Social change work is hard and frustrating and wonderful and terrible; it is also, at times, funny, quirky and just plain fascinating. With this blog we hope to capture all that goes into what we do at Capital Good Fund, and we invite you to join the conversation!

Tuesday, July 8, 2014

A Tip For Starting Your Nonprofit - Don't Look Like A Putz

Here's a tip: when starting a nonprofit, do enough research to know what you're talking about.  I
learned this the hard way.  Way back in the summer of 2008, when I was doing some of the legwork for Capital Good Fund (speaking to community partners and potential funders, writing a business plan, etc.), I set up a presentation a group of bankers and financial experts.  The idea was to present to them my vision for a nonprofit financial service provider and to then get their feedback.

Great idea, right?  Well, everything was going swimmingly--people were getting so excited!--until the Q & A began.  The first question I got was, and I'll never forget this, "Tell us about your underwriting criteria."  Nothing wrong with the question save for the fact that I had no idea what on earth underwriting was!  What I don't recall is what I said in response, but I got feedback afterward to the effect that I looked like a bit of a putz.

Fortunately, I've since learned what underwriting is: it's simply the process of reviewing an application for a credit card, loan, insurance, product and the like.  Thus you can see why that was the first question; if you want to be a nonprofit lender, the criteria for denying or approving loans is pretty critical!

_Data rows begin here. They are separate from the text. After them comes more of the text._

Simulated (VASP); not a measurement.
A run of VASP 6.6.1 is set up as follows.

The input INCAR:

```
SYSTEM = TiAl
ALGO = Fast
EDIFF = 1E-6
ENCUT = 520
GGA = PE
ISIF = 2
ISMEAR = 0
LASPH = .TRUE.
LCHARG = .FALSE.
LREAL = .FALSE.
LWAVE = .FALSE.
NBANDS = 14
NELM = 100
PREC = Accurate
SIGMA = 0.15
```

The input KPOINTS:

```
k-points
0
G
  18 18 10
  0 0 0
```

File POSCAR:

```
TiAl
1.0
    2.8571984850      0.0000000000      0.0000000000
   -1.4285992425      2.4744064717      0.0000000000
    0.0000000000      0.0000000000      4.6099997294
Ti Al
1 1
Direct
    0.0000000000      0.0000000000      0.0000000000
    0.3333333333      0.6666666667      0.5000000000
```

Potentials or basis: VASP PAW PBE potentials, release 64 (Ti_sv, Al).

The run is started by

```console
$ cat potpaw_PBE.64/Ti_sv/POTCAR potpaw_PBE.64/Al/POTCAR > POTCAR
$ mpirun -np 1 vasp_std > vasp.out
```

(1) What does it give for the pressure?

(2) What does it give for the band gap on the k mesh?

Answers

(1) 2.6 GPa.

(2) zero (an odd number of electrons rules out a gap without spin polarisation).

So don't look like a putz.  When you go into a meeting or presentation, get some background on the person to whom you are presenting.  Know exactly what you want to get out of it.  And most importantly, anticipate the questions you are likely to get and be ready to answer them.  For instance, if you are planning to offer free math tutoring to middle schoolers in Providence, you should at least know the fundamentals: what the problem is (e.g., Providence students are scoring 10% below the state average); what is currently available to students (if you don't know that there is already a large and well-funded tutoring program, for example, you're going to look like a putz!); and what you are thinking of offering, even if it's just a rough idea.

It isn't that you need to know everything, obviously.  Just enough to give people confidence that you are serious about the project.  Do that and people you'll be amazed by the extent to which people will offer your advice and make introductions to help you along the way!